In a sharp and growing rebuke to Western academic and media narratives, the Indian diaspora in the United Kingdom has forcefully rejected the continued use of the term “South Asian” to describe people of Indian origin, calling it a deliberate erasure of India’s distinct civilisational identity, heritage, and global contributions.
Spearheading the movement is Insight UK, a prominent socio-cultural group representing British Hindus and Indian-origin communities, which issued a scathing statement last week on its official social media platform. The group declared that Indians are not a generic subset of South Asia and that the label serves to flatten, distort, and misrepresent a nation of 1.4 billion people with a 5,000-year-old civilisation.

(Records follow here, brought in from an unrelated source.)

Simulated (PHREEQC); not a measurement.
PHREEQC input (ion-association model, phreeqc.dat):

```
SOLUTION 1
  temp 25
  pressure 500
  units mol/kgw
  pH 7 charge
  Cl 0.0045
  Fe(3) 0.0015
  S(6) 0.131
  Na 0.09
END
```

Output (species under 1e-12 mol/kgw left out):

“The Indian diaspora rejects the use of the term ‘South Asian,’ which is frequently employed by Western academics and media. They argue that this label, intended as a convenient regional grouping, tends to obscure India’s unique cultural identity rather than celebrate it,” Insight UK wrote.
𝐈𝐧𝐝𝐢𝐚𝐧 𝐃𝐢𝐚𝐬𝐩𝐨𝐫𝐚 𝐏𝐮𝐬𝐡 𝐁𝐚𝐜𝐤 𝐀𝐠𝐚𝐢𝐧𝐬𝐭 𝐭𝐡𝐞 “𝐒𝐨𝐮𝐭𝐡 𝐀𝐬𝐢𝐚𝐧” 𝐋𝐚𝐛𝐞𝐥
The Indian diaspora reject the use of the term “South Asian,” which is frequently employed by Western academics and media. They argue that this label, intended as a… pic.twitter.com/sJawRqaNIX
— INSIGHT UK (@INSIGHTUK2) June 19, 2025
The post emphasised that India boasts a plurality of languages, spiritual traditions, philosophies, arts, cuisines, and social customs, and cannot be reduced to a geopolitical convenience drawn from post-colonial cartography. The frustration among Indian-origin Britons reflects an emerging global trend of diaspora assertiveness and cultural reclamation, particularly as Western narratives continue to homogenize vastly different South Asian societies.
According to the diaspora, the “South Asian” tag lacks cultural, religious, and historical nuance. The term indiscriminately lumps India — with its profound Dharmic traditions of Hinduism, Buddhism, Jainism, and Sikhism — with countries like Pakistan and Bangladesh, which were created as religious nation-states during the 1947 Partition.
Insight UK noted that this not only undermines the Hindu and Dharmic heritage of India but also equates it with nations that have actively persecuted their minority Hindu populations. The generalisation, they argue, is not only misleading but offensive, especially in academic, political, and media discourses where identity and representation matter deeply.
To draw a comparative analogy, the group stated, “It would be akin to conflating Germany and Albania simply because both are in Europe, ignoring vast differences in language, culture, and history.”
Social media erupted in support of Insight UK’s stand, with thousands of Indian-origin users echoing the sentiment that the “South Asian” identity is used selectively by the West to either share Indian successes or isolate its shortcomings.
“If Indians do good: South Asians. If others do good: Their country. If India does bad: India. If others do bad: South Asians. It’s a whole narrative,” wrote one user on X. Another user remarked, “India is 1.4 billion people — probably worthy of its own term.”
There was also frustration at the colonial hangover in Western academia, which still chooses to see India through the lens of British-era mappings rather than acknowledging it as a civilisational state with its own global footprint.
The Indian community, with over 2 million members, is the largest ethnic minority in the UK, and one of the most prosperous and educated. Yet, Indian-origin voices are frequently clubbed into South Asian panels, identity blocks, or cultural representations, where nuanced Indian positions are overshadowed by Pakistan-centric or pan-Islamic narratives.
Insight UK strongly objected to this intellectual laziness, stating that “being Indian is a matter of pride and a genuine reflection of their heritage — not merely a regional designation.” They further warned that this reductionist trend may have long-term implications for policy-making, representation, and diaspora cohesion.
The growing discomfort with the term “South Asian” among Indian-origin Britons is not a fringe sentiment. It is part of a larger movement to reclaim identity, assert historical truth, and resist lazy academic groupings that ignore civilisational boundaries and lived cultural realities.
As British institutions — from media houses to universities — continue to use the umbrella term for convenience, diaspora leaders are demanding a rethink, urging the West to recognise Indians as Indians, not as an indistinguishable part of a region.
“Indians are Indians. Not South Asians. Not generic brown people. Not a monolith. And definitely not a label to be used when convenient,” said a British-Indian scholar responding to the debate.